Tampa Bay Rays manager Joe Maddon was ejected from Game 2 of the AL division series for arguing a checked swing by Texas' Michael Young.
Maddon was thrown out by plate umpire Jim Wolf in the fifth inning Thursday after Young hit a three-run homer to give the Rangers a 5-0 lead.
One pitch earlier, Young tried to stop his swing on a 2-2 pitch. Wolf appealed to first base umpire Jerry Meals, who ruled that Young held up in time. Rays players were incensed on the bench, and replays showed that Young probably went too far.
After the home run, Maddon left the dugout to talk with reliever Chad Qualls. The manager yelled at Meals from the mound, then argued with Wolf when the umpire arrived at the huddle and was tossed.
"That's just the way baseball is. It's a game of inches, a game of opportunity," Qualls said. "It hasn't been going our way right now. Obviously, it's no excuse for the pitch that followed the check-swing."
It was the 16th time a manager was ejected from a postseason game and the first since Tony La Russa was thrown out of St. Louis' 2-1 loss at Houston in Game 4 of the NL championship series on Oct. 16, 2005, according to research by STATS LLC.
Texas won 6-0 to take a 2-0 lead in the best-of-five series.
Maddon also disputed a crucial call early in Wednesday's 5-1 loss to the Rangers. Plate umpire Tim Welke said a pitch hit Carlos Pena's bat with the bases loaded, ruling it a foul tip. Maddon unsuccessfully argued that Pena was hit by the pitch.
Tampa Bay failed to score when Pena and Rocco Baldelli struck out.
"Those guys are human as much as we are," Rays starter James Shields said. "Obviously, this is a frustrating time. We were losing 2-0 at the time and I think that was a crucial at-bat. ... I felt he went, and I think if they go back they might say the same thing. But when it's going game speed, sometimes the eye is not as fast as the hand."
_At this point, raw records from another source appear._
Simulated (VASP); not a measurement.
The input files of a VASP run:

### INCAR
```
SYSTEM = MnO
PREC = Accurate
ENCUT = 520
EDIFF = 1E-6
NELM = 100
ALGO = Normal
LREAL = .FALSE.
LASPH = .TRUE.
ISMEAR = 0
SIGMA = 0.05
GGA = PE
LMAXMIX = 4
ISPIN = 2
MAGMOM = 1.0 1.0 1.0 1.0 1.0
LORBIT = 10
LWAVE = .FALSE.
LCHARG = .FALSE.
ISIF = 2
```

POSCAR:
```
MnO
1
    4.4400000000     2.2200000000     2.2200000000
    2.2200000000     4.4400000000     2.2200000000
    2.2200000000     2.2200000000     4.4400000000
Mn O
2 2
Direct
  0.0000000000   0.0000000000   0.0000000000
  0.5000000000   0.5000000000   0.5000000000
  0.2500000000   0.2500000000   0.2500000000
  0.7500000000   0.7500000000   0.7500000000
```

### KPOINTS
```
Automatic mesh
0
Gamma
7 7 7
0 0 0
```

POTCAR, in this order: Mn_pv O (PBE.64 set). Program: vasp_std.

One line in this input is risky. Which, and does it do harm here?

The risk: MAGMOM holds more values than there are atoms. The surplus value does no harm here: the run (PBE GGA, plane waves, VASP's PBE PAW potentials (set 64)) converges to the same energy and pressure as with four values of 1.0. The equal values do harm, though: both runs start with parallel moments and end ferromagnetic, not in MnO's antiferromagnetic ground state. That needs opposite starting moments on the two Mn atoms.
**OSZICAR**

Welke, the umpire crew chief, said it was a judgment call by Meals.
"He felt it was close, but he felt he didn't go, and that's what he said," Welke said.
Young said the pitch was a slider that broke out of the strike zone "at the last minute."
"I checked. If he had rung me up, I would have walked back to the dugout and focused on defense like I usually do," he said. "I got the call in my favor and just tried to lock in on the strike zone at that point."